Aerosmith Album Covers – Ranked From Best to Worst

Aerosmith Album Covers: Ranked from Best to Worst

At this point, Aerosmith is an iconic rock band, loved for their music and their unique frontman Steven Tyler.  But, we can’t forget about all of those great Aerosmith album covers that we stared at over the years.  Don’t they deserve a little shine too?

That’s why, in this article, I’m going to rank Aerosmith’s albums based solely on their cover.  Starting with the album that I think had the best cover, to the album I felt totally missed the mark and had the worst cover, let’s have a little fun today and dive right in!

Aerosmith Album Covers: From Best to Worst

Let’s begin with what I believe is the best album cover by Aerosmith: Toys in the Attic.

1) Toys in the Attic (1975)

Toys in the Attic

“Toys in the Attic” is Aerosmith’s third studio album, best-selling album, and features famous songs “Walk This Way” and “Sweet Emotion.” The album cover is undoubtedly their creepiest cover, however, it’s also their most unique and eye-catching cover to date. 

The cover itself is brown with the band’s name and logo written at the top in orange. Below the band’s name is artwork with drawings of—you guessed it—toys in an attic. 

Yeah…totally not creepy guys.  

Although a bit strange, the cover art is incredibly cool and looks like something you might even have framed on a wall in your house (if you’re into that kind of thing). Not to mention, it’s fitting when considering the songs featured on the album itself, especially the title track, “Toys in the Attic,” which is said to compare the mental state of “craziness” with the wild reality of being a member of a band. 

Steven Tyler sings, “Leaving the things that are real behind…,” making a bit of sense out of the living toys on the album’s cover. The musical knowledge website Genius offers a unique interpretation of the lyrics with a quote from Steven Tyler himself. 

Overall, the music, lyrics, and cover of this album are why it’s considered their best—and I must agree!

2) Get a Grip (1993)

Get a Grip

This 1993 album cover features the Aerosmith logo branded on a cow with a pierced udder. The album is one of my personal favorites, with legendary tracks and amazing album art, it ranks at the top of my list at number two. Get a Grip, Crazy, and Livin on the Edge are the stand-out songs of the album, but the other songs are good listens, too. 

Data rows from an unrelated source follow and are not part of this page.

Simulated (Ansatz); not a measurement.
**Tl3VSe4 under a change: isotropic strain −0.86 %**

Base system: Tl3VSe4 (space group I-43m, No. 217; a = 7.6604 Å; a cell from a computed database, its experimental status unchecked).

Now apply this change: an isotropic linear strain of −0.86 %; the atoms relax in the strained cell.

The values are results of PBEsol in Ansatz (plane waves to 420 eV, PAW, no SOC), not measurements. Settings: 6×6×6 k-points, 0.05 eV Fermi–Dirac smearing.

As far as album covers go, I’ve never seen one quite like it. The branded cow was an interesting choice. It’s simple, strange, and oddly cool—nothing out of the ordinary for Aerosmith; and it seems to fit the energy of the featured songs. Perhaps the cow and its udders are a play on the title track, “Get a Grip.”

3) Nine Lives (1997)

Nine Lives

Talk about an amazing album cover. Although it was by no means a best-seller, Aerosmith’s 1997 album Nine Lives is an underrated gem. The album art is mesmerizing, featuring a rock n roll-loving cat strapped to a moving target, surrounded by daggers. 

With an array of eye-catching colors and designs, this cover is undoubtedly one of their best. The album has thirteen enjoyable tracks, most notably the song “Pink”—a track that won the band their fourth and most recent grammy in 1999 for Best Rock Performance by a Duo or Group with Vocal

In addition, the music video won an MTV Video Music Award for Best Rock Video in 1998. 

4) Rocks (1976)

Rocks

Aerosmith’s 1976 album, Rocks, produced two Top 40 hits and is considered one of their most influential works. Although not quite as popular as their “Toys in the Attic” record, this one was legendary, setting the foundation for many next-gen rock bands. 

The album cover is simple, yet effective and unique. The band name is shown at the top middle above an artwork featuring five diamonds, or Rocks, you could say. 

In his memoir Rocks: My Life in and out of Aerosmith, Joe Perry explained, “Diamonds are called rocks, and nothing is harder than a diamond. I wanted the hardest-rocking record imaginable.” He mentioned that the concept of the album cover was to convey the return of two band members, Brad Whitford and himself, after a falling out occurred between all the members. 

With this knowledge in mind, the cover becomes much more impactful; and the songs are incredible. The five members—together—make up Aerosmith: five insanely influential diamonds, paving the way for future generations of rock music.

5) Aerosmith (1973)

Aerosmith cover

Here it is—the self-titled debut that started it all. Aerosmith wasn’t an immediate hit, but over time people realized the band’s talent and potential. 

The album features the power ballad and timeless hit “Dream On,” which made the Top 10 in 1976. The album cover shows a small picture of the band members amid a sky full of clouds. At the very top of the artwork, the clouds meet the skyline and are taken over by the bright orange color of the sun. 

The band’s name is at the very top of the cover, and this time, each letter has wings—a creative way to introduce the band. The cover’s airy, whimsical design perfectly parallels the track list, making it the perfect debut album cover. 

It’s simple, but looks very hard rock professional—something you would reach for at the record store, something I wouldn’t think twice about buying—as a piece of physical or musical art. 

6) Pump (1989)

Pump

By 1989, Aerosmith had grown tremendously as individual people, as an entire group, and especially as young Rock ‘n’ Roll stars with a global audience. And the group knew what people wanted to hear. So, they gave it to them. 

Pump almost immediately produced three Top 10 singles, proving that the band wasn’t going anywhere; it was a commercial success, selling over 7-million copies in the US. 

The cover art is a black and white photograph of two trucks—a smaller truck sitting on top of a larger one. The band’s winged symbol is printed in purple ink, adding a bit of color to the photo. 

On the side of both trucks’ hoods are the letters “F.I.N.E.” The album’s liner notes explain this as an acronym for “F’d Up, Insecure, Neurotic, and Emotional,” which seems to refer to the band’s behavior and emotions as they were in and out of rehab.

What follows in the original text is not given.